He's 54 years old, receives $183,500 in annual pay and oversees a $62.5-million enterprise. Even so, he's younger, less affluent and runs a smaller operation than most of his colleagues across the state.
That's the composite portrait of the Orange County chief executive officer, according to a newly released study of 468 public companies across California.
The study, which includes data from 100 of Orange County's largest public companies, was prepared by the Economic Research Institute in Newport Beach and sponsored by the accounting firm of Arthur Andersen & Co.
The average annual compensation of Orange County chief executives was 39% less than the state median of $303,000 and 52% below the median income of $383,000 for executives at Los Angeles companies, which reported the highest average pay.
The compensation figures are based on salary and bonuses only. Income from other sources, such as executive stock ownership, is not included.
Management and compensation experts said because most Orange County companies are relatively young growth companies that have not yet achieved consistent profitability, their chief executives are expected to work for smaller salaries. In turn, they typically receive stock options that will become potentially lucrative if their companies prosper and their stocks increase in value.
In addition, county executives, more than counterparts in other areas, tend to be major shareholders in their companies and rely on their stock ownership for a portion of their income, according to David J. Thomsen, director of the Economic Research Institute.
"These executives say to themselves, 'If I pay myself $250,000, I've got to pay my second guy $190,000. But if I pay myself less, I can pay him and everyone else less, too.' " Thomsen said.
The dependency on future stock gains means that even though Orange County executives might be excellent managers, their future net worth is influenced in part by overall market fluctuations, such as the record-setting decline of recent weeks.
Western Digital's chief executive, Roger Johnson, "might be making good decisions, but that doesn't mean the stock is going to do well," said Jone Pearce, associate professor of administration at the Graduate School of Management at UC Irvine.
Executive recruiters said the lower median compensation might make Orange County less attractive to potential chief executives.

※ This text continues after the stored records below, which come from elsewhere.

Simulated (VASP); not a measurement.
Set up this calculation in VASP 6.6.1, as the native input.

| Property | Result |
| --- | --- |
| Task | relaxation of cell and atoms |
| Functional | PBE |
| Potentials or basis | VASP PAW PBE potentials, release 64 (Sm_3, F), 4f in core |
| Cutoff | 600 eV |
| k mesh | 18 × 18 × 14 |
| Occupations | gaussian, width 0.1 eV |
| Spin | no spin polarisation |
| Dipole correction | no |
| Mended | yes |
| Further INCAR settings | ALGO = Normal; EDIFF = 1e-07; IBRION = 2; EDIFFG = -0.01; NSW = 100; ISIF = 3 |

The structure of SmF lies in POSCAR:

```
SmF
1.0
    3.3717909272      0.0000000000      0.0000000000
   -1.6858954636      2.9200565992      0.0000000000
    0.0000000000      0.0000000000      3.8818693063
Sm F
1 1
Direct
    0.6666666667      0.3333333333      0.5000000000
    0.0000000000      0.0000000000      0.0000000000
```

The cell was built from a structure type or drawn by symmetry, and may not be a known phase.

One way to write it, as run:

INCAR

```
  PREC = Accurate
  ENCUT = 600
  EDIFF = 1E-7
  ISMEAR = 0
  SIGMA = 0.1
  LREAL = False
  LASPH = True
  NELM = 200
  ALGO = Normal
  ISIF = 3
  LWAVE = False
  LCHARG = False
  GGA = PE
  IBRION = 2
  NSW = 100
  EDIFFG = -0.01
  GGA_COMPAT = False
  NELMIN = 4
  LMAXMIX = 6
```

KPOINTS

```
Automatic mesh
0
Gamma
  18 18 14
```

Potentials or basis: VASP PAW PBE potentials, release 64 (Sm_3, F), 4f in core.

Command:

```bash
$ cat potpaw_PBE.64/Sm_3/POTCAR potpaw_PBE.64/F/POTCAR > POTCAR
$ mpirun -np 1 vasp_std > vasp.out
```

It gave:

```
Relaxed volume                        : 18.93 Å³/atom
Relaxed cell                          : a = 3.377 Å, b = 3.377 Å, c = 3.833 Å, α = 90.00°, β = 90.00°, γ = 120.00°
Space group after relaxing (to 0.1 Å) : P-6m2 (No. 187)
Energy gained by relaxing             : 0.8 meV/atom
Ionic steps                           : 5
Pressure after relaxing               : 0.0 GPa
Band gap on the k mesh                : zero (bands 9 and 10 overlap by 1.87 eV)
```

"From outside the state, there's still a big attraction to Orange County," said Mark Bregman, manager of the executive search division of D.L. Weaver & Associates of Santa Ana. "But within the state, there is no big magic. When people see that they make less here, it will be less attractive."
While $183,500 per year might sound like a lot of money to most people, Thomsen said chief executives of publicly owned companies often earn less than their counterparts at comparable private firms.